Capital Chronicles #24

Strategy for startups, unlocking the next AI innovation cycle with data, cloud unit economics in 2024, and why SaaS isn’t dead (yet)

Hello there! Welcome to Capital Chronicles, saving you hours every week with ~2-3 minute summarised insights from the best venture builders, investors and capital allocators out there.

As subscriber #TBD, read on for the latest…

🛠️ On venture building…

The laws of strategy do exist for startups (Roger Martin): the core principles of strategy, such as defining an integrated set of choices to compel desired customer action, the nature of competitive advantage, and competition, remain the same for startups as for established companies. Key differences: (1) starting with a customer gap based on non-existence versus unsatisfactory outcomes, and (2) focusing obsessively on mental and physical availability, ensuring customers are aware of their existence. Obscurity is a major adversary for startups.

Apply competitive strategy to startups in a more sophisticated way by balancing the similarities with the differences from established companies.

🧭 On venture investing…

Accessing corporate data: the key to unlocking AI’s next innovation cycle (Emergence Capital): the next revolution in AI will not be driven by more powerful algorithms or larger public datasets, but by the vast, high-quality corporate data currently locked within enterprises. Four key areas of emerging opportunity for startups: engaging experts for high-quality data, leveraging latent data within business apps, capturing data in context without disrupting workflows, and securing proprietary data by helping enterprises build their own custom models.

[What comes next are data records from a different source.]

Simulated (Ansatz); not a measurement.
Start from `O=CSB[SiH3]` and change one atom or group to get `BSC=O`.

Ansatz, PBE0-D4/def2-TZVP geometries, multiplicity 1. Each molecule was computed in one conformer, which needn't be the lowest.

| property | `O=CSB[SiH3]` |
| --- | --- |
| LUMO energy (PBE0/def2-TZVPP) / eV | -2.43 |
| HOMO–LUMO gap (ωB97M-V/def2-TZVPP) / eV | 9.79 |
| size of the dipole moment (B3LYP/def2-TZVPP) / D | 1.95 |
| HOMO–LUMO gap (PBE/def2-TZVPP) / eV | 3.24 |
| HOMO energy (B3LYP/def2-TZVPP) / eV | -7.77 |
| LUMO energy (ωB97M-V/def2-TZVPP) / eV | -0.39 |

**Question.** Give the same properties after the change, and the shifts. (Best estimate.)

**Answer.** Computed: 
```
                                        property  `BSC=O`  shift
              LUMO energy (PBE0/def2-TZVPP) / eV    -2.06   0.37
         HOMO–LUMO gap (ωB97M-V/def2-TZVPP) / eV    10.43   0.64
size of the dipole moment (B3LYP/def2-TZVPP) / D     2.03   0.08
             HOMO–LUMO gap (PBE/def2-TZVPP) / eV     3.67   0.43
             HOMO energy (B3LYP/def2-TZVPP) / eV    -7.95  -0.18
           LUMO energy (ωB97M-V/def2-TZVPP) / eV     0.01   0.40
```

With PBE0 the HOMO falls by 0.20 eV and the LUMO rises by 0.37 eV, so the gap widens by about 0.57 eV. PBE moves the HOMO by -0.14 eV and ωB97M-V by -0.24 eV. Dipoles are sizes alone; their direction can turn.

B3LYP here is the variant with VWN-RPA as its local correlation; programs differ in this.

Look for unique companies applying novel methods to unlock corporate data and generate value.

📖 Learning resource…

Understanding your unit economics is even more critical in 2024 (OnlyCFO): with a heightened focus on balancing high growth with efficiency in post-ZIRP markets, software company leaders and investors must know the nuances of the basics to allocate capital effectively and understand future cash flow potential: risk (payback period), cash burn impacts (the cash flow trough), capital efficiency (burn multiple and ARR per FTE), unit profitability (LTV/CAC ratio), expansion potential (net revenue retention) and timing investment (stacking S curves).

Learn the basics of cloud unit economics and know how to react to changing conditions.

📊 Market insight…

SaaS isn't dead (yet) and AI could make it bigger (Meritech Capital): despite many predicting the end of SaaS due to significant technological advancements in AI, SaaS has never been stronger. In 2024, the median top 10 public SaaS company boasts nearly $2.3B in ARR, growing at 26% YoY, and achieves a Rule of ~50, with high structural retention and upsell capabilities. As a sustaining innovation, AI will make the strong companies even stronger. Successfully embedding AI technologies into core offerings could see TAMs expand dramatically.

Refine your SaaS investment thesis by better understanding how these market leaders can navigate the transition from cloud to AI-enhanced solutions.